As the sun began to set behind the home bleachers, providing a Spartan golden hue over the lonely gridiron, the conversations came easy for a half dozen people linked by a season few in Deptford Township will ever forget.
It doesn’t matter how many decades go by (it’s now four, for anyone counting). It doesn’t matter if some move down the shore or others are often too busy with work. They still find each other.
And when they do, the stories are endless because they were making history back then, in the fall of 1978. Their memories are still vivid, as if they were only a few years removed and in their early 20s and not their late 50s.
“It was the best,” Tony Orio said. “The best two years I had.”
“A lot of guys went on to do other big things,” Joe Wilson added. “But I’m going to remember that for the rest of my life, absolutely.”
On Thursday, March 13, 40 years, 3 months and 12 days since they finished an undefeated season with a 14-0 win over Collingswood for the South Jersey Group III championship, they reminisced. They gathered at their alma mater’s football field, shared memories, and made new ones, too.
The Spartan football heroes will gather again at Auletto’s on March 26 for the annual Gloucester County Sports Hall of Fame banquet, where they’ll be honored and when one of their own will be a part of the 2019 induction class: Daniel Greene, the quarterback and leader of the 1978 Deptford championship team.
Unfortunately Greene’s honor is a posthumous one. He passed away 11 summers ago, at 47 years old, of a heart ailment.
“(The induction) is so well-deserved,” said Wilson, who caught the game-winning pass from Greene in the ’78 championship game. “(Fellow Class of ’79 member) Joe McKenna worked on that, 100 percent. And it’s great for us, it’s well-deserved, so well-deserved. It should have happened by now, but nobody took the ball and ran with it. We have (a charity golf) tournament we run every year. His name is alive.”

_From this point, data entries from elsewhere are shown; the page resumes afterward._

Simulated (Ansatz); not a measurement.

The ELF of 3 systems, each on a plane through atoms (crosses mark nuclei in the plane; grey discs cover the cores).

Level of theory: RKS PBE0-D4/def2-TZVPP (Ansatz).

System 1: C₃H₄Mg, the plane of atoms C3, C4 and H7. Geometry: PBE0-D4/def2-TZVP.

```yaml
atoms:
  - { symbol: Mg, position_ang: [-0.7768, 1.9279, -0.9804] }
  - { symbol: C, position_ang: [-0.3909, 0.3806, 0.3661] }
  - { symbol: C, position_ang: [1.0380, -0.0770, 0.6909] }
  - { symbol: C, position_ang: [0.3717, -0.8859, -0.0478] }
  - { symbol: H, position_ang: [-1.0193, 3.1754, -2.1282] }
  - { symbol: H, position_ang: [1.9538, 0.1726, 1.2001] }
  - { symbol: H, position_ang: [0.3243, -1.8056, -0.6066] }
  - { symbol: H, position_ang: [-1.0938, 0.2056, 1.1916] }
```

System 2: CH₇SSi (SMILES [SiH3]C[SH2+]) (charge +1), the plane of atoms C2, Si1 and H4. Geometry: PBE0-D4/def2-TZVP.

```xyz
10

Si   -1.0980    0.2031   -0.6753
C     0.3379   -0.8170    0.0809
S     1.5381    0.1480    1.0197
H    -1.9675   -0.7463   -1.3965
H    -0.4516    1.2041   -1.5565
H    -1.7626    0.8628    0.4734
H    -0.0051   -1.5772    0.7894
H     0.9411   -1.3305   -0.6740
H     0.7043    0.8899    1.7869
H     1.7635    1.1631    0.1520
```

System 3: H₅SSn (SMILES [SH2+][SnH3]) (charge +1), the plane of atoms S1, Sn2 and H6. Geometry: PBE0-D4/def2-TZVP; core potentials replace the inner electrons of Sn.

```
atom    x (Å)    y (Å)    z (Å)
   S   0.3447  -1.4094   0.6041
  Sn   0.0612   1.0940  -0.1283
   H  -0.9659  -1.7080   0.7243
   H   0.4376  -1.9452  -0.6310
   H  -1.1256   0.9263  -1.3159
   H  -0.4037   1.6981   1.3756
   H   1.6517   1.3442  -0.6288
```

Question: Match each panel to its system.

In July of 2008, on their way from the viewing to the funeral in Mickleton, Wilson, McKenna, and Anthony “Dooley” Rastelli hatched a plan to remember their friend. This spring, the 8th Annual Danny Greene Memorial Golf Outing will bring the band of brothers together again at Riverwinds in West Deptford.
The event honors Greene and other fallen members of the community with all of the proceeds supporting Deptford youth organizations.
“We knew we had to do something,” Wilson said. “It was the biggest shock. He was in the most in shape guy, he was reffing football, doing everything (to stay active), he was getting ready to ref football when he passed away. That guy lived a straight-laced life.”
“I still have a picture of Danny in my closet,” Rastelli said. “He’s still a part of our life, every day.”
The impromptu meeting last week wasn’t a somber one, though. The smiles were contagious for Wilson, Rastelli, McKenna, Orio, Mike Beers, and Greene’s widow, Nancy Greene-Hagan, as they told stories of their friends and recalled memories on the field behind them.
Like the family atmosphere created by late, beloved head coach Joe Corbi, who many credited for breaking down racial barriers within the program a few years earlier. Or about the time Corbi and his coaching staff pulled the seniors into the office after a pre-season practice in ‘78.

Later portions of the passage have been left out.